The ozone layer is Earth’s natural defence against the effects of ultraviolet radiation from the Sun. Found between 12 and 31 miles (20 and 50km) up in the planet’s stratosphere, this layer of colourless gas absorbs the harmful components of ultraviolet B or UV-B. But just like the threat of climate change the ozone is damaged and each year for the past few decades, a hole has been opening above Antarctica, thanks in no small part to the emission of CFC chemicals into the atmosphere.
The Antarctic ozone hole forms each year between September and December.
But a European mission studying the hole has announced this week the hole has already reached its maximum size for 2020.

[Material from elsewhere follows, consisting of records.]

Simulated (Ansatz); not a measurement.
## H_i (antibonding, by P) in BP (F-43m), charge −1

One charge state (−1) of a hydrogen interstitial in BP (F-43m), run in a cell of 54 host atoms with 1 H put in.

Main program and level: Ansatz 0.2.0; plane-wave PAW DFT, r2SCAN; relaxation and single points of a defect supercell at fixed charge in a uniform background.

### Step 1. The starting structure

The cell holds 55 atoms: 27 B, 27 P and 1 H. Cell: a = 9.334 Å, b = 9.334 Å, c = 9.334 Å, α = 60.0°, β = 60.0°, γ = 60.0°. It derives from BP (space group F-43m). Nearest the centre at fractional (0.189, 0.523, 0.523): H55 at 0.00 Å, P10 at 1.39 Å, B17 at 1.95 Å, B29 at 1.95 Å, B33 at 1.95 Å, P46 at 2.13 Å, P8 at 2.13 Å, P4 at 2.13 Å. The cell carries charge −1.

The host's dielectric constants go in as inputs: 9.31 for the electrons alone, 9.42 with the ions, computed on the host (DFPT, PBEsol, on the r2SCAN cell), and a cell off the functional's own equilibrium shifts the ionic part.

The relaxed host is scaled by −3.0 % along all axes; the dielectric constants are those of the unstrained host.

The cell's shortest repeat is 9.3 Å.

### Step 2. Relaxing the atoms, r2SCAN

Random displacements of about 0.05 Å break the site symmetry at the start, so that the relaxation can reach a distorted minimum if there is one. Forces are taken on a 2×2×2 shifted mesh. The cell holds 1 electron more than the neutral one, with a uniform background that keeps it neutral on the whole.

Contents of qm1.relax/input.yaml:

According to the World Meteorological Organization (WMO), the hole rapidly expanded from mid-August and peaked in early October.
At its peak, the hole expanded to a worrying 9.2 million square miles (24 million square kilometres).
And as of October 6, the hole has reached its 2020 maximum of nearly 8.9 million square miles (23 million square km).
The WMO tweeted on Tuesday: “The #ozone hole over the #Antarctic is one of the largest and deepst in recent years, per @CopernicusECMWF, @NASAEarth, @envrironmentca and WMO’s Global Atmosphere Watch network.
“Analyses show the hole has reached its maximum size for the year.”
The ozone hole is being monitored by the Copernicus Atmospheric Monitoring Service in cooperation with NASA, Environment and Climate Change Canada as well as the WMO’s Global Atmosphere Watch.
Vincent-Henri Peuch, director of the Copernicus Atmosphere Monitoring Service, said: “There is much variability in how far ozone hole events develop each year.
“The 2020 ozone hole resembles the one from 2018, which also was a quite large hole, and is definitely in the upper part of the pack of the last fifteen years or so.”
In 2019, scientists announced the ozone hole has shrunk to the smallest size on record.
At the time, the hole shrunk from a maximum of 6.3 million square miles (16.4 million square km) in September to just 3.9 million square miles (10 million square km) until the end of October.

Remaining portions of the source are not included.